To Infrared, and Beyond with Kathryn Smith
The SETI Institute is a non-profit corporation that explores, understands and explains the origin and nature of life in the universe and the evolution of intelligence. This past October, the Institute partnered with high school districts in eight states, selecting a total of 14 teachers for the 2019 NASA Airborne Astronomy Ambassadors (AAA)program where scientists, researchers, and the teachers got to analyze data taken from space. This SETI managed program provides a great opportunity for teachers to understand and appreciate the research process of exploring infrared images in a better way. Also, it gives them a real-world experience to take back and further inspire students interested in the STEM fields. Participating teachers receive training in astrophysics and planetary science, along with flight training. Their training includes a week-long immersion experience at NASA’s Flight Research Center Hangar 703 in Palmdale, California, with participation in research flights aboard NASA’s Stratospheric Observatory for Infrared Astronomy (SOFIA). Kathryn Smith, an advanced placement Chemistry and Physics Teacher at Hart High School, was one of the chosen few to make it on this mission.
For most of her adult life, Kathryn has been teaching. Holding a degree in Chemistry she took on the task and was excited to utilize her knowledge in science during the SOFIA mission.
“I have taught almost all levels of Chemistry and Physics at Hart High providing me a wide variety of experiences in both,” says Kathryn.
In college, Kathryn found that working with peers was often more difficult than the curriculum and she is grateful to see positive development in the last few years.
“I was very happy when I saw a lot of leadership roles were for women: the scientist , telescope operators and one of our pilots were women. In college in my physics and math classes; getting along with your peers and finding ways to socialize when you are the minority in the group was rough,” says Kathryn recalling college experiences and her flight on SOIFA.

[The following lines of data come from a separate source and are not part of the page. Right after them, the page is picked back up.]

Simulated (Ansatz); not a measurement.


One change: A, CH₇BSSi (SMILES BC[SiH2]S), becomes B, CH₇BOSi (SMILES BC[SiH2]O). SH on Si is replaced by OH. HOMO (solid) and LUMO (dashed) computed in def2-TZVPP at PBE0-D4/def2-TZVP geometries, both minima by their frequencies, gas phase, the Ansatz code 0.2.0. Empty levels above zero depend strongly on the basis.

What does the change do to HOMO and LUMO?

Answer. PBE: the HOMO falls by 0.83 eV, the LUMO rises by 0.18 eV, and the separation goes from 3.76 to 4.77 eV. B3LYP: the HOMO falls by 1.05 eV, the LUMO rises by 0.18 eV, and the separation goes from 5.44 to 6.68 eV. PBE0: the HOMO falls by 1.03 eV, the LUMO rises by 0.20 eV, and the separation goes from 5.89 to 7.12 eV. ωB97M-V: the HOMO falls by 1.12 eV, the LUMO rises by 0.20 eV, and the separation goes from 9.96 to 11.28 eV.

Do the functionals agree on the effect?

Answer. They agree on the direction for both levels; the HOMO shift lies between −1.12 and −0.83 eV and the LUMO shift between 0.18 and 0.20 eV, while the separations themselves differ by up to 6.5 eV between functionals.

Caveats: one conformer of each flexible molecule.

Her advice to her students and young women in the STEM related industries is,” have patience and as you grow [emotionally and physically] to remember everyone is growing too and when negative things happen to politely correct the negativity and learn from it.”
To be a part of the SOFIA mission was quite the process. “Any teacher who has three years of teaching physics, earth science or astronomy could apply. You submit essays explaining who you are, what you teach and what leadership roles you have taken on at work and what kind of population you work with and a panel of people decide on this process,” she shared. During the mission teachers are able to observe the scientist, ask questions, and work in the dedicated teacher workstation which allowed them to analyze data in the visible light spectrum on a ten-hour, overnight flight. Prior to the flight, Kathryn studied several webinars to include Astronomy courses to understand the language and terms used and even a course on the plane and the various instruments used throughout the evolution.
The SOFIA mission was extensive and very informative. Teachers were given an opportunity to not only get hands on training but the ability to speak with industry leaders on what to expect in their future work force. Kathryn is bringing the knowledge she gained from this to her students hoping to feed their interest with real-life lessons and the specialized lesson plan provided from the SETI Institute. “Teaching is not necessarily easy but over the years I have found different models to explain things from the different questions students have had. “Over the summer we had to go over a two week-long lesson plan that discusses how we see things over the light spectrum,” she continued.